California Court of Appeals, Second District, Seventh Division
Oct 12, 2010
No. B217618 (Cal. Ct. App. Oct. 12, 2010)

Opinion

NOT TO BE PUBLISHED

APPEAL from a judgment of the Superior Court of Los Angeles County No. BA284883, Ruth Ann Kwan, Judge.

Stephen M. Hinkle, under appointment by the Court of Appeal, for Defendant and Appellant.

Edmund G. Brown, Jr., Attorney General, Dane R. Gillette, Chief Assistant Attorney General, Pamela C. Hamanaka, Senior Assistant Attorney General, James William Bilderback II and J. Michael Lehmann, Deputy Attorneys General, for Plaintiff and Respondent.


PERLUSS, P. J.

A jury convicted Ardiste Tann of assault with a firearm and found true a related firearm enhancement allegation. The trial court sentenced Tann to an aggregate state prison term of eight years and ordered him to pay $9,905.58 in victim restitution. On appeal Tann contends there was insufficient evidence to support his conviction. He also challenges the court’s restitution order. We affirm.

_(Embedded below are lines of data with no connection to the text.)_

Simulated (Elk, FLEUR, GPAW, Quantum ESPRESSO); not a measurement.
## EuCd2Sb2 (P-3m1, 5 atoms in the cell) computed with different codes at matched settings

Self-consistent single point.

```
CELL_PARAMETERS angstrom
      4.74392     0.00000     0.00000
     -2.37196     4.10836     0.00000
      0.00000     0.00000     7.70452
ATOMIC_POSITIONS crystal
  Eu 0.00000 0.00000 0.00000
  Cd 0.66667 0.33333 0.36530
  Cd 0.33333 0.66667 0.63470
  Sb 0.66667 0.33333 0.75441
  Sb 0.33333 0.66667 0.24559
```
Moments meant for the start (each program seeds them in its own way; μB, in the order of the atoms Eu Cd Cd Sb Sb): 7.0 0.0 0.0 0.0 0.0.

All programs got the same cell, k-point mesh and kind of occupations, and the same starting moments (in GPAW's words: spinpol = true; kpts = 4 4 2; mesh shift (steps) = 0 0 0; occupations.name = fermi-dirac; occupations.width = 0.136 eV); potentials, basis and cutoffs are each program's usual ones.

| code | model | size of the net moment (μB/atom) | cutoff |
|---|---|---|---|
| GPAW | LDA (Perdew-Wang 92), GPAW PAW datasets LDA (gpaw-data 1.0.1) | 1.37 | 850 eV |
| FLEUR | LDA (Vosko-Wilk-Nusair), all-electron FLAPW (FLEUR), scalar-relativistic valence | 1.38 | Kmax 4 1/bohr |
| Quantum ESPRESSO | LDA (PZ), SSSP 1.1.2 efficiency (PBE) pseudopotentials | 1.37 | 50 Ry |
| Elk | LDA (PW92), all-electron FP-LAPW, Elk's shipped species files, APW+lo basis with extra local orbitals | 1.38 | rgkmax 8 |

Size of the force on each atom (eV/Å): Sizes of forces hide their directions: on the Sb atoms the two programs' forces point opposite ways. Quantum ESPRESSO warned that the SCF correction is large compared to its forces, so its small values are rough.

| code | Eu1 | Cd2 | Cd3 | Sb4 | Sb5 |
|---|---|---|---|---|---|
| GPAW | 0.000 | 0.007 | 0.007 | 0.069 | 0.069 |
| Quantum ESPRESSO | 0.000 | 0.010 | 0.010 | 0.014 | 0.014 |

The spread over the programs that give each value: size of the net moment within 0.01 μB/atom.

FACTUAL AND PROCEDURAL BACKGROUND

Tann was charged in an amended information with the attempted premeditated murder of Steven Talbert (Pen. Code, §§ 664, 187(a)) (count 1) and assault with a firearm on Talbert’s nine-year-old stepson, Jabil Muhammad (§ 245, subd. (a)(2)) (count 2). As to count 1, it was specially alleged that Tann had personally and intentionally used and discharged a firearm proximately causing great bodily injury to Talbert (§ 12022.53, subds. (b), (c), (d)). As to count 2, it was alleged that Tann had personally used a firearm (§ 12022.5, subd. (a)).

Statutory references are to the Penal Code.

According to the evidence at trial, Tann, an invited guest at Talbert’s house for a barbeque, pulled out a gun and fired several shots. Tann, who had been drinking alcohol throughout the day, deliberately fired two of the shots into the sidewalk in front of Talbert. The first bullet ricocheted off the sidewalk and hit Talbert in the leg. The second bullet ricocheted off the sidewalk and came within one or two feet of Muhammad, who was standing near Talbert. Talbert called Tann a “bitch” and moved toward him. Tann shot Talbert in the hip, then raised the gun again, pointed it at Talbert’s head and pulled the trigger. Talbert raised his arm in front of his face, and the bullet struck Talbert in the forearm. Tann drove away. Talbert underwent two surgeries to repair injuries caused by the gunshots.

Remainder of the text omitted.